WASHINGTON—The National Governors Association (NGA) today announced the selection of three states—Pennsylvania, Kentucky and New Hampshire—to receive grant funds and technical assistance to develop policies that increase the options for students to earn high school credits toward graduation.
Many states are expanding the measure of their education systems from fixed timelines that do not necessarily mean a student has mastered course material to educational outcomes, such as a student’s readiness for college and career training. Flexibility in awarding credit could be beneficial to re-engage students who have dropped out or are at risk, and states could reduce the cost of education.
Several school districts and states have explored the option of allowing students to earn high school credits through various forms, including:
- online courses;
- college courses that earn both college and high school credits (commonly known as dual enrollment);
- expanded learning opportunities (ELOs);
- extracurricular activities;
- volunteerism; and
“Awarding credits based on inputs like enrollment and attendance leave educators with limited options to provide remedial services that will support students during the transition to more rigorous standards and assessments,” said Kentucky Gov. Steven Beshear. “I am pleased that our state has this opportunity to learn how we can advance our credit awarding policies to better serve students.”

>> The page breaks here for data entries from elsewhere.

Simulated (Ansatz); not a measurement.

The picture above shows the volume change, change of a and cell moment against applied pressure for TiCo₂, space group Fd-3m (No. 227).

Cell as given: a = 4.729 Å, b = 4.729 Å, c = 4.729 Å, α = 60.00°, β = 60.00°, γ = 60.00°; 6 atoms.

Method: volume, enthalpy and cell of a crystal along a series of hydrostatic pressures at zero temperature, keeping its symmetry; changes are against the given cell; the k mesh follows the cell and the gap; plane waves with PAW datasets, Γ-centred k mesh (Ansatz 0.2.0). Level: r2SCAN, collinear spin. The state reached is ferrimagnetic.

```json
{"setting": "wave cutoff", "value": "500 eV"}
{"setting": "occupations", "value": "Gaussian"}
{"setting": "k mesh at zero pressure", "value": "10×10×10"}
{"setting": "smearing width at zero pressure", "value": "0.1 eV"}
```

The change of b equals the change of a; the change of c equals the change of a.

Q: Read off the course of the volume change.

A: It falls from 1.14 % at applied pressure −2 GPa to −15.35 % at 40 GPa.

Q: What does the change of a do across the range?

Grantee states will receive technical assistance from NGA staff, as well as consultants from the private sector, research organizations and academia as part of the project. They also will be provided with access to and training on how to use a policy audit tool designed to help them determine what new policies will need to be enacted to help students earn credit more flexibly.
Funding for this project was made possible by the Charles Stewart Mott Foundation.